Where are the women?
If your graduate students don’t see people who look like them amongst their fellow students, they may feel isolated. That can be fixed over a relatively short time by considering a more holistic admissions policy, combined with seeking outside help in mentoring these more diverse student cohorts.
If your students don’t see women successful as post-docs and professors, they may feel like there are no role models. This is also fixable over time, but the timescales at play are probably longer. In the meantime, I encouraged my friend to connect his students with female faculty in allied departments, through coursework, committee membership, or just socially. I think it’s important for the advisor to take an active role in fostering these connections, because the students may not even realize who and where the women are on campus. If there aren’t enough women in allied disciplines on your campus, then connect your students with women in your field at other universities.

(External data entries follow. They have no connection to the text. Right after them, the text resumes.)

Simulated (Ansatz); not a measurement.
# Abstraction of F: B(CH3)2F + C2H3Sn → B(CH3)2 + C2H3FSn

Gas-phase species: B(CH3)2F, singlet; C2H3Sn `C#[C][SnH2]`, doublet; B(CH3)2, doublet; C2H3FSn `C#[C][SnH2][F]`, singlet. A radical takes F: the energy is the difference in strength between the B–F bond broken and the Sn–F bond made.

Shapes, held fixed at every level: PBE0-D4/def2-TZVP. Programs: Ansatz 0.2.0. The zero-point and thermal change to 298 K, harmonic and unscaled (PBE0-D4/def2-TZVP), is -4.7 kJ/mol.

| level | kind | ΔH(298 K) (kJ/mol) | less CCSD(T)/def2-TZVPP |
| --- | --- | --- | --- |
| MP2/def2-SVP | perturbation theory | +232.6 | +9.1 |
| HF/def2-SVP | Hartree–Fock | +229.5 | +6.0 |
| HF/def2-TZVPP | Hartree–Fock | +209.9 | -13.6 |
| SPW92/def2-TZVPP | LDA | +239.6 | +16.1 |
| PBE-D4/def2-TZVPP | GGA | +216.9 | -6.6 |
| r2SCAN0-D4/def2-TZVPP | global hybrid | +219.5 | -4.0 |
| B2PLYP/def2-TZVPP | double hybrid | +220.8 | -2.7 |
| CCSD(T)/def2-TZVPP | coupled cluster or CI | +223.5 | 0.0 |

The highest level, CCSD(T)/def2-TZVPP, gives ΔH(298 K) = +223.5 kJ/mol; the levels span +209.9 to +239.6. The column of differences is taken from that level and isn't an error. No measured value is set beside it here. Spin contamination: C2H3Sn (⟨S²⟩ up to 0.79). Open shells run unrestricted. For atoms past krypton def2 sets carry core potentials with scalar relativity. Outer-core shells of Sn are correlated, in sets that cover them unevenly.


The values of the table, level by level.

If your students don’t see women as invited seminar speakers or on course reading lists, they may be questioning their place in the field in general. There are women who give great talks and write superb papers, this can be fixed if the faculty just put in some additional effort.
Who are the men?
This may be harder to figure out, for a guy with male privilege, but if he listens closely, he may discover that there are one or a few bad apples among his colleagues or in the department’s postdoc and student ranks. These are the men who harass or even assault women, usually serially, and usually preying on power dynamics. The women who stay usually figure out who those men are and learn to avoid them as much as possible, while other women may choose to simply leave, whether they’ve been the first-hand subject of harassment or assault or just want to get away before it happens to them.
What is the departmental culture like?
There are plenty of aspects of departmental culture that may be overtly sexist: inappropriate conversation and “jokes”; men talking over women in the classroom, seminars, and meetings; travel policies and field work situations that put women in unsafe or uncomfortable positions; and many more. My friend should be watching and listening for those overt and subtle forms of sexism and doing what he can to squash them.
There’s another aspect of departmental culture, that while not overtly sexist may be having the effect of disproportionately affecting women. That’s a culture of overwork – and it’s rampant among leading departments.
I once spent time in a department where every faculty member, postdoc and graduate student had a couch in their office, and there was an expectation that people slept in their offices at least part of the time. This was a place that saw no problem scheduling a seminar at 4:30 pm on the Wednesday before Thanksgiving and advertised an hourly undergraduate research assistant position that required being available to respond to the professor’s requests by email within 2 hours, 24/7/365. Frankly, students of every gender should be turned off by such an always on culture of overwork, because its not only anathema to work-life balance or any life at all, but not even very productive to be working all the time. For women, who disproportionately shoulder care-giving and domestic responsibilities, or can see themselves as future caregivers, finding themselves in a place where its expected that students sleep in the office could be a sign to run screaming for the exits.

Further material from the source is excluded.